I am trying to proof the following question: we are claiming that given any sentence φ and any model M (of the same vocabulary), and any variable assignments g and g′ in M, then M, g |= φ iff M, g′ |= φ. We want the reader to do two things. First, show that the claim is false if φ is not a sentence but a formula containing free variables. Second, show that the claim is true if φ is a sentence.

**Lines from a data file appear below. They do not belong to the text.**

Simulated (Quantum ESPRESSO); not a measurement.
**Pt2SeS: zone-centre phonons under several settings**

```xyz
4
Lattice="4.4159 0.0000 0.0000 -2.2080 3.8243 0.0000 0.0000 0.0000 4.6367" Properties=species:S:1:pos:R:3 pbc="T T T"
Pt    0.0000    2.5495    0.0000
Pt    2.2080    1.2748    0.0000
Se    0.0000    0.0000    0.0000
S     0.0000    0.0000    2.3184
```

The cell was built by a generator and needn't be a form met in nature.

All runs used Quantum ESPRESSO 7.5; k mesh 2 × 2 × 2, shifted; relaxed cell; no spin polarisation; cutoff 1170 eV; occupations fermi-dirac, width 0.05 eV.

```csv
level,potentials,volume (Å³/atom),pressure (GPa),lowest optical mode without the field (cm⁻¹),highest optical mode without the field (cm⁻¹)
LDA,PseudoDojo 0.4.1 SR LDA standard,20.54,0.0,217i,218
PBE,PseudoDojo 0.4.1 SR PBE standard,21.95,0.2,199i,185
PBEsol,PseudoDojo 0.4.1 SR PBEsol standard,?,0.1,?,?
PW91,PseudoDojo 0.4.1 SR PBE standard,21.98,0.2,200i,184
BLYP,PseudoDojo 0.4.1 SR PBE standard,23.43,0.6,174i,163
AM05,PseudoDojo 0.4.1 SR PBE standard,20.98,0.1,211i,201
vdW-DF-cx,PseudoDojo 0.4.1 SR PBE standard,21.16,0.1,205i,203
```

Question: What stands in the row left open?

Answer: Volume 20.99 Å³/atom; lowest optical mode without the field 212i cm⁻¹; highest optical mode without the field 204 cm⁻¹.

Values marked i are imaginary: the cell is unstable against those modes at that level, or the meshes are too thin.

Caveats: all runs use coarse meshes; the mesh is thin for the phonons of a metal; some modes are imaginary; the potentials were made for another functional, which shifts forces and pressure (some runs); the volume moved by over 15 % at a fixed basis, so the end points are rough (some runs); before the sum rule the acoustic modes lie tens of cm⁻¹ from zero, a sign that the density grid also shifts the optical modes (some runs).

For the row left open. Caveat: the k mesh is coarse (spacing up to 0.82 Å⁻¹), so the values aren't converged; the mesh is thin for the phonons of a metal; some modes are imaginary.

I have tried the following approach: Here, given any sentence $\phi$ and any model $M$ (of the same vocabulary), and any variable assignments $g$ and $g'$ in $M$ then, $ M,g\models \phi\; \iff \; M,g'\models \phi $. Now if $\phi$ is a formula, then from the definitions of satisfaction of formula in a model $M$ the first one is given below,\ $ M,g\models R(\tau_1,...,\tau_n) \iff (I_F^g(\tau_1),...,I_F^g(\tau_n)) \in F(R) $\ $ M,g'\models R(\tau_1,...,\tau_n') \iff (I_F^{g'}(\tau_1),...,I_F^{g'}(\tau_n)) \in F(R) $\
But here $I_F^g(\tau_1) \neq I_F^{g'}(\tau_1)$ because the term $\tau_1$ can have different values for the assignments $g$ and $g'$ for the model $M$. Thus $ M,g\models \phi\; \iff \; M,g'\models \phi $ is not true if $\phi$ is a formula. The other definitions of satisfaction of formula are not needed to check as it has to satisfy all the definitions.
I am really not sure if I'm going into the right direction. There are six different satisfaction definitions given for a formula $\phi$. Can anybody help me if this is the correct way? Or how can I write the proof?